He used his savings to pay the mortgage, but they soon ran out. Karl told his local paper: "My wife works part-time, but the money just isn't enough. I used to call Northern Rock and arrange payment deals, but then just a couple of weeks later they were seemingly forgotten about and I'd have to go through the same process again. I've got a wife and daughter and they shouldn't have to go through this. It seems that Northern Rock have been eager to kick me out of the house. Everything seems to have been fast-tracked. I got a letter from them saying they were going to take me to court. Usually this takes a few weeks, but in my case it was a few days."
As unemployment rises relentlessly in the recession, the number of people who won’t be able to pay their mortgages is sure to soar. Many have also borrowed against what was increased equity in their property. Now, as house prices fall, if they lose their homes, they will still almost certainly owe more than the current market price of the property (if it can be sold, that is). They will be homeless and in huge debt to the banks at the same time. This is simply unacceptable.
New Labour’s indifference is all the more brutal because the state has shown that it possesses enormous powers (if not the answers) when it comes to the financial crash. Commitments totalling £500 billion have been made to the banks’ bail-out. Local authorities or housing associations could, for example, be given the powers and resources to buy up homes under repossession orders and rent them back to the occupants. Of course, the Brown government has no intention of doing this.
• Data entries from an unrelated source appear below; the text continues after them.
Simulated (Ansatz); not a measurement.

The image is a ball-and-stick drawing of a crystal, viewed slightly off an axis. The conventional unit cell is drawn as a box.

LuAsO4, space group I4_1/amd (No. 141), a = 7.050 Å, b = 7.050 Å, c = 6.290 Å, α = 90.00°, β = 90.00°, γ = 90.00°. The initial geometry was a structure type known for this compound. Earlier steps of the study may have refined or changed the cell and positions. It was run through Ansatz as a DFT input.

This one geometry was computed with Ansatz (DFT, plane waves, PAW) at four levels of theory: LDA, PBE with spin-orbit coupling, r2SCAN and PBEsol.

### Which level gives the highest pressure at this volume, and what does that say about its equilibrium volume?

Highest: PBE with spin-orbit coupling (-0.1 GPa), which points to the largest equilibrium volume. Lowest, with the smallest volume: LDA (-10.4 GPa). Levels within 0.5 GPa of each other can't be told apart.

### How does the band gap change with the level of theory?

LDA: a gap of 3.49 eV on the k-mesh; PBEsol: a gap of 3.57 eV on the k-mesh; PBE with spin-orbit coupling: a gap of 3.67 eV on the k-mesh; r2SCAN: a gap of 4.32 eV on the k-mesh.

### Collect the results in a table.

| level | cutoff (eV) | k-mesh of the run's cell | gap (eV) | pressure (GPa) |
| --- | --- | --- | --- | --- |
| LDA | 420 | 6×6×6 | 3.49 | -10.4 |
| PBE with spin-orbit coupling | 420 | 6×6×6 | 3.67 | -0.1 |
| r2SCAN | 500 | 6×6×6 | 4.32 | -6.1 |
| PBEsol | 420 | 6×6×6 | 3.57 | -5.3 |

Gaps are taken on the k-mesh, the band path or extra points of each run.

Instead, the government is pressing on with more state-funded home-ownership schemes, even though banks have stopped lending to anyone who doesn’t have a substantial deposit. Developers have stopped building and housing associations who work in partnership with private companies cannot possibly meet their targets; associations will also face increasing financial difficulties as a result of unsold properties and unused land.
Dai Davies asks: “What is the benefit to taxpayers of keeping these banks alive, if they cannot be directed to helping people in dire housing difficulty?” Quite so. The mortgage crisis is soluble. Existing mortgage debt could be cancelled and future payments determined by a formula based on the cost of new building and ability to pay, to be agreed through the democratic process. Empty homes could be requisitioned to house the homeless. Ridding ourselves of New Labour and the business state it presides over will enable us to carry these policies into practice.